Base class for groups#

class sage.groups.group.AbelianGroup#

Bases: Group

Generic abelian group.

is_abelian()#

Return True.

EXAMPLES:

sage: from sage.groups.group import AbelianGroup
sage: G = AbelianGroup()
sage: G.is_abelian()
True

class sage.groups.group.AlgebraicGroup#: Bases: Group

class sage.groups.group.FiniteGroup#

Bases: Group

Generic finite group.

is_finite()#

Return True.

EXAMPLES:

sage: from sage.groups.group import FiniteGroup
sage: G = FiniteGroup()
sage: G.is_finite()
True

class sage.groups.group.Group#

Bases: Parent

Base class for all groups

is_abelian()#

Test whether this group is abelian.

EXAMPLES:

sage: from sage.groups.group import Group
sage: G = Group()
sage: G.is_abelian()
Traceback (most recent call last):
...
NotImplementedError

is_commutative()#

Test whether this group is commutative.

This is an alias for is_abelian, largely to make groups work well with the Factorization class.

(Note for developers: Derived classes should override is_abelian, not is_commutative.)

EXAMPLES:

sage: SL(2, 7).is_commutative()                                             # needs sage.libs.gap sage.modules sage.rings.finite_rings
False

is_finite()#

Returns True if this group is finite.

EXAMPLES:

sage: from sage.groups.group import Group
sage: G = Group()
sage: G.is_finite()
Traceback (most recent call last):
...
NotImplementedError

is_multiplicative()#

Returns True if the group operation is given by * (rather than +).

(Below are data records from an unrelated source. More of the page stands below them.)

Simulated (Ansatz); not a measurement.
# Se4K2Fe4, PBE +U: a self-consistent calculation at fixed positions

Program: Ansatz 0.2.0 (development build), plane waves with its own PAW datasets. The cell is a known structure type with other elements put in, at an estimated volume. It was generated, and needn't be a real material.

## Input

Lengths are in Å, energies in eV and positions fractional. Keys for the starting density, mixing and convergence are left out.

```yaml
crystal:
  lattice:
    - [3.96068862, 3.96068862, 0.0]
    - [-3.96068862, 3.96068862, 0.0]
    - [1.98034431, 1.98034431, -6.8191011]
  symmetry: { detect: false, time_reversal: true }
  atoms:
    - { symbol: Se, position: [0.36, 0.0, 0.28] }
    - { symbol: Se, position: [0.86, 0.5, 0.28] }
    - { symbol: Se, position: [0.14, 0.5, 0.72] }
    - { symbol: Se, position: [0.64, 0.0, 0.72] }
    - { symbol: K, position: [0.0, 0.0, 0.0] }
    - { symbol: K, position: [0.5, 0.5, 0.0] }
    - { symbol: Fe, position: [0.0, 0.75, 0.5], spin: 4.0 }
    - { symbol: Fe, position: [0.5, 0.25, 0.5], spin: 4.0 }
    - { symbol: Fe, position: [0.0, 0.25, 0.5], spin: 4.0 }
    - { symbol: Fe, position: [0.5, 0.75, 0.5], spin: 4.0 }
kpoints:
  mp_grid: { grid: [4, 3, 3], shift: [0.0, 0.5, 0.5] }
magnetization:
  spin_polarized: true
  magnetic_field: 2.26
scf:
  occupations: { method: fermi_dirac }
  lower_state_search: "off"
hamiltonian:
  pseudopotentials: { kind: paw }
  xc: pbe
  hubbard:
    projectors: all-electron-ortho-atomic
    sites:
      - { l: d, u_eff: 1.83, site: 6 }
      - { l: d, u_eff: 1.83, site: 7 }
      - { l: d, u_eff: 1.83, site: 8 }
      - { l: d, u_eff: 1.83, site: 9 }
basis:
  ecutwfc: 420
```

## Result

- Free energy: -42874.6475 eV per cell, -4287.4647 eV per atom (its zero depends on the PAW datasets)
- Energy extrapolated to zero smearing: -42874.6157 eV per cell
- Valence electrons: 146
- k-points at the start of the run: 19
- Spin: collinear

Override for additive groups.

EXAMPLES:

sage: from sage.groups.group import Group
sage: G = Group()
sage: G.is_multiplicative()
True

is_trivial()#

Return True if this group is the trivial group.

A group is trivial, if it consists only of the identity element.

Warning

It is in principle undecidable whether a group is trivial, for example, if the group is given by a finite presentation. Thus, this method may not terminate.

EXAMPLES:

sage: groups.presentation.Cyclic(1).is_trivial()
True

sage: G.<a,b> = FreeGroup('a, b')
sage: H = G / (a^2, b^3, a*b*~a*~b)
sage: H.is_trivial()
False

A non-trivial presentation of the trivial group:

sage: F.<a,b> = FreeGroup()
sage: J = F / ((~a)*b*a*(~b)^2, (~b)*a*b*(~a)^2)
sage: J.is_trivial()
True

order()#

Return the number of elements of this group.

This is either a positive integer or infinity.

EXAMPLES:

sage: from sage.groups.group import Group
sage: G = Group()
sage: G.order()
Traceback (most recent call last):
...
NotImplementedError

quotient(H, **kwds)#

Return the quotient of this group by the normal subgroup \(H\).

EXAMPLES:

sage: from sage.groups.group import Group
sage: G = Group()
sage: G.quotient(G)
Traceback (most recent call last):
...
NotImplementedError

sage.groups.group.is_Group(x)#

Return whether x is a group object.

INPUT:

x – anything.

OUTPUT:

Boolean.

EXAMPLES:

sage: F.<a,b> = FreeGroup()                                                     # needs sage.groups
sage: from sage.groups.group import is_Group
sage: is_Group(F)                                                               # needs sage.groups
True
sage: is_Group("a string")
False